This week, the Federal Energy Regulatory Commission (FERC) approved Constellation Energy’s request to fast-track its revival of the Three Mile Island nuclear power ‌plant in Pennsylvania. The plan is to bring the once-doomed power plant back online sometime next year to service a nearby glut of power-hungry Microsoft data centers. For the hyperscaler and its area neighbors, energy relief can’t come soon enough.

Star Power

Microsoft struck a deal with Constellation in 2024, committing to a 20-year contract to buy all the electricity produced by the 835-megawatt reactor at the Crane Clean Energy Center on Three Mile Island (that is, the reactor that didn’t melt down 47 years ago). For reference, nearby Pittsburgh requires about half that much energy. Microsoft needs the power not only for its data centers in the state but also those in Chicago, Ohio and especially northern Virginia, where it has a major presence in so-called Data Center Alley. 

The waiver Constellation received from FERC could significantly accelerate the timeline for Crane’s revival; previous projections didn’t see the plant coming online until 2031. In the meantime, electricity costs continue to rise:

  • In Virginia, home to over 600 data centers, residential electricity bills surged nearly 15% year-over-year as of March, according to the US Energy Information Administration; in neighboring Maryland, residential costs rose an astounding 89%.
  • In Pennsylvania, the Public Utilities Commission recently warned residents to expect higher electricity costs starting this month, due partly to surging data center demand; bills may rise 10% or more.

A bipartisan group of Pennsylvania lawmakers is pushing legislation to protect residents from data center-related price hikes, mirroring proposed federal legislation and the White House’s Ratepayer Protection Pledge, already signed by many hyperscalers. 

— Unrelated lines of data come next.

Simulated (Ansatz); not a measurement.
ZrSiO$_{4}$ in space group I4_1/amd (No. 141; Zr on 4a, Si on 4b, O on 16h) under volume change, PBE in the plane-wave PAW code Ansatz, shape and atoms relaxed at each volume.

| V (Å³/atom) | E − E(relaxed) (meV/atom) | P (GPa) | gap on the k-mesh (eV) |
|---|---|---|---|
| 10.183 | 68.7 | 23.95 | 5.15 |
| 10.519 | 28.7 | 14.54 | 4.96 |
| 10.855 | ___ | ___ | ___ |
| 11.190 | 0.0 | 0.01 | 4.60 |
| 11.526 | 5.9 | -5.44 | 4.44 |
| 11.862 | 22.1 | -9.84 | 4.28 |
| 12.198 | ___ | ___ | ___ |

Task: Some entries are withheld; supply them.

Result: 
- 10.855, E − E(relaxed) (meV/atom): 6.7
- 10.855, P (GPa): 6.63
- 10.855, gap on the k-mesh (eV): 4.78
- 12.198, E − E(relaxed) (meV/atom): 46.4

Fuse it or Lose it: Elsewhere in the realm of nuclear power, startup Thea Energy raised $100 million in Series B funding this week as it works to build commercial-scale fusion reactors. The science of nuclear fusion (as opposed to the fission process at Three Mile Island and elsewhere) remains highly complex, though Thea Energy co-founder and CEO Brian Berzin told The Daily Upside in February that it will be “delivering electrons reliably to end customers within a decade.” That $100 million certainly helps.